June 9, 2014

The Valley Formerly Known As

Apricots on an old treeOnce upon a time, the fertile acres of the Santa Clara Valley were dubbed the Valley of Heart's Delight. But like so many others, it was Silicon Valley that drew me here. Our industry has transformed the world, leaving scant traces of the valley's rural past.

My bicycle has taken me through the less developed land of nearby counties: Santa Clara, Santa Cruz, Monterey, San Mateo, Alameda, Marin, Napa, Sonoma, Stanislaus, San Benito, San Luis Obispo. [I get around.]

The back roads meander through wild land, with deer and coyotes, turkeys and towering redwoods. They also cross farmland, with horses and cattle, fields of berries and grapes, lettuce and cabbage. There aren't many orchards left.
They took all the trees
Put 'em in a tree museum
Schoolchildren make field trips to plots that are kept for historical purposes. A few plots remain in family hands, barely enough to sustain the occasional roadside stand. Much of the “local” produce at our farmers' markets travels here from California's Central Valley.

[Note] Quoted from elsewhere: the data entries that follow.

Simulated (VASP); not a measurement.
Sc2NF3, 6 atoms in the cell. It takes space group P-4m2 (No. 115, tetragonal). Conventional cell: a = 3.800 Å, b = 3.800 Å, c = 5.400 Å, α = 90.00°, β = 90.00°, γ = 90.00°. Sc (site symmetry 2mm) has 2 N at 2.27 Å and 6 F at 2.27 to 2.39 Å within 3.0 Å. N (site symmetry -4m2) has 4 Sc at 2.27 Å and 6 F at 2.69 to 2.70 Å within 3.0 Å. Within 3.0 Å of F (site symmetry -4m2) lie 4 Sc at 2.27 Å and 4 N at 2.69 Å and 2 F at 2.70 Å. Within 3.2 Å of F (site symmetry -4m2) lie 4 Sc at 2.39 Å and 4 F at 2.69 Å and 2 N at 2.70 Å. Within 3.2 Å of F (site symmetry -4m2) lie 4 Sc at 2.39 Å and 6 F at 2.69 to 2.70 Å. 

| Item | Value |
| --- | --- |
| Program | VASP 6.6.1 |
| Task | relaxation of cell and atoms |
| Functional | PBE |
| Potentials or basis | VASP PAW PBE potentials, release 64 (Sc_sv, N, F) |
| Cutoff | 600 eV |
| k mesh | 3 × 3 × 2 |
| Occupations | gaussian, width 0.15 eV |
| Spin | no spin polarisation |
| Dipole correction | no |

Single Matilija poppy flower
My bike route to (and from) work varies little; for the past two years, the final stretch to the office is a 4-mile segment of a multi-use trail. By now, I have passed the sights along the trail more than 150 times, and learned to identify some of the native flora. Dazzled by the trailside Matilija poppies and California flannel bushes, three or four gnarled and stubby trees were easy to overlook.

Here, between the right-of-way for high voltage transmission lines and the freeway, are the remains of an orchard. A couple of trees, abandoned and neglected for decades, are studded with tiny apricots. Intensely flavorful tiny apricots. (I couldn't resist sampling some.) There is very little flesh around the stone, unlike the (mostly flavorless) variety we find in the grocery store.
Old tree laden with apricots

1 comment:

  1. I know of a couple of abandoned orchards that are reminders of how the Valley used to be. For example, there are straight rows of olives both on the Sunol side of Mission Peak, and on Sunol Ridge above the town of the same name. New England and New York are home to many ghost towns whose abandonment dates from the end of milltowns and the beginning of the modern, urban industrial period. It quite common to come up ranks of shriveled and bent apple trees when wandering a bit off-piste in those areas. There's a slightly sad Orchard Park with a farmstand at the Sunnyvale Community Center on Michelangelo (or Rembrandt?) where some club rides meet.